• Dev Rel
  • Technical
A Novice’s Journey Into Machine Learning: Vol 2

(Source: John Del Castillo)

Previously on the Machine Learning Series: 

This is the second article in our ongoing series exploring the machine learning landscape.  

In our previous article, we  

  • Looked at the landscape of machine learning frameworks 
  • Settled on using TensorFlow in Python for our maiden voyage 
  • Set a goal for ourselves—to use the vast stream of metrics from Instaclustr’s Managed Service to make useful predictions and observations about the state of a cluster 
  • And finally, worked through the first set of TensorFlow tutorials which focus largely on machine vision and convolutional neural networks (CNN).  

These tutorials gave us a great insight into how powerful this technology can be, but they don’t have much relevance to our desired goal. 

In this article, we’ll continue our adventure into machine learning with TensorFlow. 

What is a Neural Network? 

Before we dive into the practical work, we should understand the basics about what we are going to build—a neural network solution. 

A neural network is a type of machine learning solution which is designed to mimic the way a human brain operates. Multiple nodes, or neurons, are responsible for taking input from a problem, applying some sort of algorithm and then feeding the result to their interconnected neurons. 

This process repeats as many times as necessary until it achieves a result—a machine learning model that can be used to solve problems or make predictions. 

Choosing the Right Model 

In our previous article we worked through tutorials that employe CNN solutions, and I started to look at what other types of neural networks there were to find one that is appropriate for our goal of predicting cluster metrics. 

Unsurprisingly, there are a lot! From the basic perceptron and feed-forward networks all the way to deep convolutional and the newest flavor of the week, transformers. 

Mixed in there we can find the Recurrent Neural Network, or RNN, the description of which makes it a prime candidate for working with our metrics data 

“Recurrent neural networks (RNN) are a class of neural network that is powerful for modeling sequence data such as time series or natural language.”  Tensorflow.org 

The keyword in there being time series, like the metrics we want to analyze.  

And thus, we are drawn into a whole new set of tutorials and more reading to see how appropriate this technology is for our purposes. 

Additionally, all the models we’ve looked at until now have been classification models, where the algorithm will attempt to classify input with weighted probabilities, i.e., “this is a picture of a boot”.  

For our goals, we want something that can predict a value into the future based on data from the past. That is where we need to use a regression algorithm in our model. 

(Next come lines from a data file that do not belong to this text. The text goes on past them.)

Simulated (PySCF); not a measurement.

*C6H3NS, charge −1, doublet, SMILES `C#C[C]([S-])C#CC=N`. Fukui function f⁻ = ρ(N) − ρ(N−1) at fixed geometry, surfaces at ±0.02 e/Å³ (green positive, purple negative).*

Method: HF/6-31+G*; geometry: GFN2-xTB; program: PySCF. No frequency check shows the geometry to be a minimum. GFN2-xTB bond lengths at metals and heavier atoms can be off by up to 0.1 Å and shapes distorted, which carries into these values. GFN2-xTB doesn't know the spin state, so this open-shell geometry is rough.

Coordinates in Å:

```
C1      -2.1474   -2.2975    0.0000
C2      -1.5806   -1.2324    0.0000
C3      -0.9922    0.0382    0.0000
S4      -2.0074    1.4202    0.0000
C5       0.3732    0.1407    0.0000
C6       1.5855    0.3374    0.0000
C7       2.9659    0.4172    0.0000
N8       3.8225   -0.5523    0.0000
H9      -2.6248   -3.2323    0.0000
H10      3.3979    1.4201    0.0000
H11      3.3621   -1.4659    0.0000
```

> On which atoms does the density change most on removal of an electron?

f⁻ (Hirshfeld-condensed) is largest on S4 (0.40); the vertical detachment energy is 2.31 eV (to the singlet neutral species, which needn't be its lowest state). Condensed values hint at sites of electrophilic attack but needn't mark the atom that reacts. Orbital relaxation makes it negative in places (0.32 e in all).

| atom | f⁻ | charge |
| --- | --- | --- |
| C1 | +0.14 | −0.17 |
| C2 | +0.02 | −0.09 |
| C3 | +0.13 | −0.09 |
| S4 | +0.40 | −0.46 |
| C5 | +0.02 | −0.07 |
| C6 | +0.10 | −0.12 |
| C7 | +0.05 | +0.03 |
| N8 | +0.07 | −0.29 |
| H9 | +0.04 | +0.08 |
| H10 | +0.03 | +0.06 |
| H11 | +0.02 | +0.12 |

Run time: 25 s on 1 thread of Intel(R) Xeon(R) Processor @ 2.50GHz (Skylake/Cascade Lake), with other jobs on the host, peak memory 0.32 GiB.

What Are Regression Algorithms? 

In simple terms, regression algorithms take sets of data as inputs and attempt to find relationships between a target value and the other values in the dataset. 

There are many types of regression algorithms, one being linear regression which attempts to plot a single line through the dataset and minimize the distance between the prediction and the datapoints. 

Machine learning frameworks support a wide variety of regression algorithms, and we can try multiple different algorithms to find the one most suited to the types of problem we are trying to solve. 

So now we have a solid idea of the type of model and the most appropriate technique, let’s see if we can find something to steer us in the right direction. 

Time Series Forecasting 

Visualization of metrics data set 

Once again, tensorflow.org has fantastic tutorials to help us navigate these waters. First, we can use the basic regression tutorial to get a feel for the problem we want to solve. 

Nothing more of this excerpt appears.